If you are comparing resin figures vs STL files, you are probably trying to solve a very specific hobby problem: you need the right people in the right scale, and you do not want to waste time or money getting there. For diecast displays, dioramas, and miniature photography, that choice affects everything from scale accuracy to paint prep to how fast you can actually finish a scene.
For most hobbyists, this is not really a debate about which option is better in general. It is about which option fits your setup. A printed resin figure is the finished physical item you can hold, prep, paint, and place in your scene. An STL file is the digital model you buy or download so you can print it yourself. Same character, same pose, same intended use maybe, but very different path from checkout to display.
Resin figures vs STL files for hobby projects
If your main goal is getting figures onto a shelf, into a parking lot scene, or next to a 1:64 build with minimal delay, resin figures usually make more sense. You are paying for the file preparation, printer setup, supports, print time, cleanup, and curing to already be handled. That matters more than many people expect, especially in smaller scales where tiny print issues are easy to miss until the model is in hand.
STL files make more sense when you already have the equipment and know how to use it. If you own a resin printer, understand orientation and support placement, and are comfortable with cleanup and curing, an STL can give you more flexibility. You are buying access to the design rather than a single finished item. For builders who print regularly, that can be a big advantage.
The real dividing line is not skill level alone. It is workflow. Some hobbyists want to spend their bench time painting, weathering, and building scenes. Others enjoy the print process itself and want control over scale, output, and batch quantity.
What you get with physical resin figures
A resin figure is the straightforward option. You order it, wait for delivery, do any final prep needed, and put it to work in your project. That is especially useful for builders who care about scale realism but do not want to become part-time printer technicians.
For diorama builders and diecast photographers, physical resin figures reduce friction. You can compare the figure directly against your vehicle, backdrop, or structure kit as soon as it arrives. If your scene is 1:64, 1:32, HO, or another defined scale, having the finished figure in hand makes placement decisions easier.

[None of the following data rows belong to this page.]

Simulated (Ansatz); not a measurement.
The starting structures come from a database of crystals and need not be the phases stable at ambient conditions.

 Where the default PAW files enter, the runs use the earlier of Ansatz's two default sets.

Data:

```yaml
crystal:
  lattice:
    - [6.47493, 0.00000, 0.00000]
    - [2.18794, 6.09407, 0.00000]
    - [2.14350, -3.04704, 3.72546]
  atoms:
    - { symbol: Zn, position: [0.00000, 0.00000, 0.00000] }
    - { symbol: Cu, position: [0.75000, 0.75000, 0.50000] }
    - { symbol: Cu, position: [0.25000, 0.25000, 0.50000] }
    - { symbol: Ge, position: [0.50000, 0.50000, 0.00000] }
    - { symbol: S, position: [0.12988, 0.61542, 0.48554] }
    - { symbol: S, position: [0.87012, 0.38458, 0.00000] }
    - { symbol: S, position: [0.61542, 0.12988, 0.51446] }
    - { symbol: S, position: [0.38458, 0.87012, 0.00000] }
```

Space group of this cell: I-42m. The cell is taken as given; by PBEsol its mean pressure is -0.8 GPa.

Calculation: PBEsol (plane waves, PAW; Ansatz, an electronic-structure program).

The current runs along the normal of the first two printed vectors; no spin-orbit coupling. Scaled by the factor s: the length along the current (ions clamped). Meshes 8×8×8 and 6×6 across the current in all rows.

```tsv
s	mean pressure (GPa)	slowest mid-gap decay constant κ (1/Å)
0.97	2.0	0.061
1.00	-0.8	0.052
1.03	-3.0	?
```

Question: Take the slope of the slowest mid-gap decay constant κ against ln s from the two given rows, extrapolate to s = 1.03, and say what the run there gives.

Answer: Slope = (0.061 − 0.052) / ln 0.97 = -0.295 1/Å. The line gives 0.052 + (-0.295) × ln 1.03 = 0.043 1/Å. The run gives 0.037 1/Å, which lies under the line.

There is also less guesswork in the result. With a good resin print, the proportions, stance, and surface details are already resolved in physical form. You are not troubleshooting failed prints, warped parts, or support scars caused by your own settings. That reliability is a big reason many collectors and builders still prefer finished resin figures even when STL files are available.
The trade-off is flexibility. If you need ten copies of the same figure, or want to resize it slightly for a custom application, a finished resin piece is less adaptable than the source file. You are also paying for production and labor, which is fair, but it means the per-figure cost can be higher than self-printing if you are making larger quantities.
Where STL files have the advantage
STL files are strongest when customization and repeat printing matter. If you are building a crowded race scene, a service station, a military layout, or a custom display with multiple copies of similar poses, owning the file can save money over time. Print one test piece, dial in the scale, then run more as needed.
That matters for hobbyists who work across more than one scale. A figure that works at 1:64 might also need to be printed for 1:87 or 1:32 depending on the project. With an STL, scaling is possible, although it is not always as simple as reducing or enlarging the file and pressing print. Very small scales can lose visual strength, and very large scales can reveal details that were never modeled for close-up viewing.
STL files also give experienced users more control over the final result. You can choose your resin, adjust layer height, orient the part to favor visible surfaces, and decide how aggressively to support small limbs or accessories. If printing is already part of your hobby bench, that control is useful, not burdensome.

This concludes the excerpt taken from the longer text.